How to keep queries low latency as concurrency increases

Catalin Iacob <iacobcatalin@xxxxxxxxx> · Tue, 30 Oct 2012 01:11:31 +0100

As I increase concurrency I'm experiencing what I believe are too slow
queries given the minuscule amount of data in my tables.

I have 20 Django worker processes and use ab to generate 3000 requests
to a particular URL which is doing some read only queries. I ran this
with ab concurrency level set to 4, 12 and 20. With some aggregation
using pgbadger here are the results:

concurrency 4
Number of queries: 39,046
Total query duration: 4.255s
Slowest query: 33ms
Total taken to execute slowest query 6000 times: 1.633s
Number of queries taking over 100ms: 0
Number of queries taking over 50ms: 0
Number of queries taking over 25ms: 1
Number of queries taking over 10ms: 7

concurrency 12
Number of queries: 39,035
Total query duration: 7.435s
Slowest query: 174ms
Total taken to execute slowest query 6000 times: 2.617s
Number of queries taking over 100ms: 2
Number of queries taking over 50ms: 4
Number of queries taking over 25ms: 17
Number of queries taking over 10ms: 99

concurrency 20
Number of queries: 39,043
Total query duration: 11.614s
Slowest query: 198ms
Total taken to execute slowest query 6000 times: 4.286s
Number of queries taking over 100ms: 5
Number of queries taking over 50ms: 19
Number of queries taking over 25ms: 52
Number of queries taking over 10ms: 255

All tests have 0 INSERTs, 0 UPDATEs, 0 DELETEs, aprox. 18000 SELECTs
and 21000 OTHERs (Django's ORM sends a lot of SET TIME ZONE, SET
default_transaction_isolation TO 'READ committed'; etc)

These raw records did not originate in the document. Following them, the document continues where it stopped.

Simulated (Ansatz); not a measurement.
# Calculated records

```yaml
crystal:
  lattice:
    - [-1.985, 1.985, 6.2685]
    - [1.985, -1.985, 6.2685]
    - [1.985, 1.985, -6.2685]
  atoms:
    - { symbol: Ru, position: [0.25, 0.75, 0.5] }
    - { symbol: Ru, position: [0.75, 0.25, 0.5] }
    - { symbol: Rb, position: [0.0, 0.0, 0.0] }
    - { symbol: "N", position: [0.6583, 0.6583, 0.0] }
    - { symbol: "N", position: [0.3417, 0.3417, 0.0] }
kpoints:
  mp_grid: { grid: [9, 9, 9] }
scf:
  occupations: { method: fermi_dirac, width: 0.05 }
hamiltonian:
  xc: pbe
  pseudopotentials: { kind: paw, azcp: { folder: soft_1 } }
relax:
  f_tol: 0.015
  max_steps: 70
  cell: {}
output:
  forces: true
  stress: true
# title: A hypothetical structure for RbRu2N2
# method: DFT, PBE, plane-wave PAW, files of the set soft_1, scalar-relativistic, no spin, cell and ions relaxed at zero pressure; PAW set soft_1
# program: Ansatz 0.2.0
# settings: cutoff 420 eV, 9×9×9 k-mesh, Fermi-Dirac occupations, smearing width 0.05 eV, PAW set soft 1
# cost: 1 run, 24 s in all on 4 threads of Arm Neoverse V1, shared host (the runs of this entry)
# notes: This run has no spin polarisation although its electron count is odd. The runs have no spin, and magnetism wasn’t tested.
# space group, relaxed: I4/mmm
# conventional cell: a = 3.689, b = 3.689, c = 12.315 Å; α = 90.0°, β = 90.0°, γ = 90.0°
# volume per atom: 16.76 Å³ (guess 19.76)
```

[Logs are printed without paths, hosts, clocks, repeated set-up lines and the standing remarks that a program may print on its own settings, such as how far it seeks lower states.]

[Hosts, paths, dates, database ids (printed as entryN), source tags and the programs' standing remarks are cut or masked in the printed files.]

The 3 queries that take longest in total are:
SELECT "django_site"."id", "django_site"."domain",
"django_site"."name", "vwf_customsite"."site_ptr_id",
"vwf_customsite"."geo_reference_id",
"vwf_customsite"."friendly_domain", "vwf_customsite"."ws_machine",
"vwf_customsite"."public", "vwf_customsite"."user_limit",
"vwf_customsite"."hidden_login_and_registration",
"vwf_customsite"."logo", "vwf_customsite"."LANGUAGE",
"vwf_customsite"."ga_tracker_id", "vwf_customsite"."always_running",
"vwf_customsite"."deleted", "vwf_customsite"."version",
"vwf_customsite"."contact_email" FROM "vwf_customsite" INNER JOIN
"django_site" ON ( "vwf_customsite"."site_ptr_id" = "django_site"."id"
) WHERE "vwf_customsite"."site_ptr_id" = 0;

SELECT "vwf_plugin"."id", "vwf_plugin"."name", "vwf_plugin"."site_id",
"vwf_plugin"."enabled" FROM "vwf_plugin" WHERE (
"vwf_plugin"."site_id" = 0 AND "vwf_plugin"."name" = '' ) ;

SELECT "django_site"."id", "django_site"."domain",
"django_site"."name" FROM "django_site" WHERE "django_site"."domain" =
'';

The tables are extremely small: django_site has 8 rows, vwf_customsite
has 7 and vwf_plugin 43. My intuition would say that for these read
only queries on tables this small no query should take more than 5 ms
even for a concurrency level of 20 and that performance shouldn't
degrade at all when going from 4 to 20 concurrent ab requests. The
CPUs are also used only about 10% so there should be plenty of
capacity for more concurrency.

The numbers above show a different situation though. The average for
the slowest query stays under 1ms but it grows when increasing
concurrency and there are spikes that really take too long IMO.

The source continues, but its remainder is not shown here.